Ivanhoe Quotes

  • Wamba: A cow jumped the moon, but a fool he jumps higher, from Wamba the serf, to Wamba the squire.

  • Wamba: A gentleman at last, and my first task is to steal a horse!

  • Rebecca: My heart is breaking, Father.

    Isaac of York: My heart broke long ago. But it serves me still.

  • Sir Brian de Bois-Guilbert: Rebecca, you must blame the fates that it was I who loved you, and not Ivanhoe - for you were always mine, and only mine - God keep you.

    [dies]

    Rebecca: My lady, in death he spoke the truth.

    Lady Rowena: Do you still love Ivanhoe?

    Rebecca: No, my lady. I stole a little happiness, perhaps - but not from you - or him - only from my dreams.

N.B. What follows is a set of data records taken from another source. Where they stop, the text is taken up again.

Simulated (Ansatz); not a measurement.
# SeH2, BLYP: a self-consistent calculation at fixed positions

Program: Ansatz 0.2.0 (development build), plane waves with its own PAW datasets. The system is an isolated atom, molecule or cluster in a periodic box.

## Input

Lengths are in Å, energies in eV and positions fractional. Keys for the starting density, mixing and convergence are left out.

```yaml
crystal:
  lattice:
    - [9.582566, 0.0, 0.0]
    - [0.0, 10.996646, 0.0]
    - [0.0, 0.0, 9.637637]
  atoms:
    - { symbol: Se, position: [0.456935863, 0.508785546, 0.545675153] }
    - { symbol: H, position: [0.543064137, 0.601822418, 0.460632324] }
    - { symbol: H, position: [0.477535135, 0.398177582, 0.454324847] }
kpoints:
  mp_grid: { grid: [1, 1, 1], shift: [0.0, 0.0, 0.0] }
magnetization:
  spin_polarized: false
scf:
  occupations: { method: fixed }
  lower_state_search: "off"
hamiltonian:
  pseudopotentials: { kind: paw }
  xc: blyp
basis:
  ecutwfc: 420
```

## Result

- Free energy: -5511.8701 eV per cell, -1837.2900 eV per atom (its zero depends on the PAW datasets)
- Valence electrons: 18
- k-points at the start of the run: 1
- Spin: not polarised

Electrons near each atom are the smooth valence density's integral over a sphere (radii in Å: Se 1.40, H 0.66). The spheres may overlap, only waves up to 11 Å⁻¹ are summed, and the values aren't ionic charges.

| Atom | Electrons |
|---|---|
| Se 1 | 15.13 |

  • Rebecca: I love you - and I must not feel it - yet Ivanhoe I love you, with all the longing in this lonely world.

  • [last lines]

    King Richard the Lionhearted: Before me kneels a nation divided - rise as one man, and that one, for England!

  • Sir Cedric: Delayed? How so?

    Wamba: Well, when I heard Normans were approaching I ran to lock up my wife. But, she'd also heard they were approaching, and locked me up instead.

  • Ivanhoe: Hold my Lords!

    Ivanhoe: I Wilfred of Ivanhoe, do challenge the judgment of this tribunal. In the name of the accused, I demand that her guilt or innocence be determined in the eyes of God by wager of battle.

  • Minor Role: Milord, there is a stranger at your gate who begs shelter. He is a Jew who calls himself Isaac of York.

    Sir Brian de Bois-Guilbert: I share no roof with an infidel.

    Wamba: Why not, sir knight? For every Jew you show me who's not a Christian, l'll show you a Christian who's not a Christian.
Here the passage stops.